Common Law Admission Test CLAT, About CLAT Common Law Admission Test

The greatest contribution of National Law Schools has been to transform legal education into a professional education in its real sense of the term and to make it attractive to Indian intelligentsia. The success of National Law School of India University, Bangalore, has inspired many States to set up similar institutions in their respective territories and at present, there are eleven Law Schools in different parts of the country. These institutions are national in the sense that substantial number of seats in all these institutions are filled up by students from all over India and the academic staff are also recruited on all India basis. All of them conduct admission tests in different centres spread all over the country and thousands of students after their ten plus two examinations take these admission tests.

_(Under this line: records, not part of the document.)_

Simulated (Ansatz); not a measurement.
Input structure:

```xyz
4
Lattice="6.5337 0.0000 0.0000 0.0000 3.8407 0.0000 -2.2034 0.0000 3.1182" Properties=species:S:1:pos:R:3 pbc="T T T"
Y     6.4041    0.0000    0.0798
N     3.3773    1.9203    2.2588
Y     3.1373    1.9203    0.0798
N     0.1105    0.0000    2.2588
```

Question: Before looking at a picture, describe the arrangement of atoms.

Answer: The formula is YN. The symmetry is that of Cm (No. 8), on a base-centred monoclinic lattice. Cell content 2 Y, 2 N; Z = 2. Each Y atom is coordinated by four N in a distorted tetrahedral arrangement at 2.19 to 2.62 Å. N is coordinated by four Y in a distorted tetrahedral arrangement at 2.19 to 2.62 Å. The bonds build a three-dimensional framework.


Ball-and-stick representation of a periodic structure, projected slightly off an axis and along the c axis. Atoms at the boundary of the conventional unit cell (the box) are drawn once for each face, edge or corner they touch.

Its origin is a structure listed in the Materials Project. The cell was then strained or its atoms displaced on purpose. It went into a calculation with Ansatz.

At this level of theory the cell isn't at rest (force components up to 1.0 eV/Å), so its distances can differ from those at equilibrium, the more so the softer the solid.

As the things stand now, each Law School conducts its own admission test and admits students as per its regulations. As a result, students aspiring for good legal education have to write a number of admission tests; and this multiplicity of admission tests has been causing tremendous hardship both physically and financially to the candidates taking these tests. This issue was raised from time to time by several people, but it drew national attention as a result of a Writ Petition filed by Mr. Varun Bhagat against the Union of India and various National Law Schools in the Supreme Court of India in 2006. In the course of hearing, the Honourable Chief Justice of India directed the Union of India to consult the National Law Schools with a view to evolving a scheme for common admission test. It may be noted that the Bar Council of India strongly supported this move towards common admission test.

Since all National Law Schools owe their existence to their respective State Legislation, there is no central agency to coordinate their activities. Therefore, a move such as common admission test requires the consensus of all National Law Schools participating in such a process. To facilitate such a consensus, the Ministry of Human Resources Development, the Government of India and the University Grants Commission of India convened the meeting of the Vice-Chancellors of seven National Law Schools namely NLSIU, NALSAR, NLIU, NUJS, NLU, HNLU and GNLU. The Chairman, Bar Council of India actively participated at these meetings. It may be noted that these seven Law Schools have been functioning for quite some time unlike other newly-established National Law Schools. After a couple of such meetings, these seven National Law Schools signed a Memorandum of Understanding (MoU) on 23rd November, 2007 committing themselves to hold the common admission test. It is quite in order to acknowledge the significant role played by Mr. Sunil Kumar, Joint Secretary, Ministry of Human Resources Development and Prof. Mool Chand Sharma, Vice-Chairman, University Grants Commission in this entire exercise.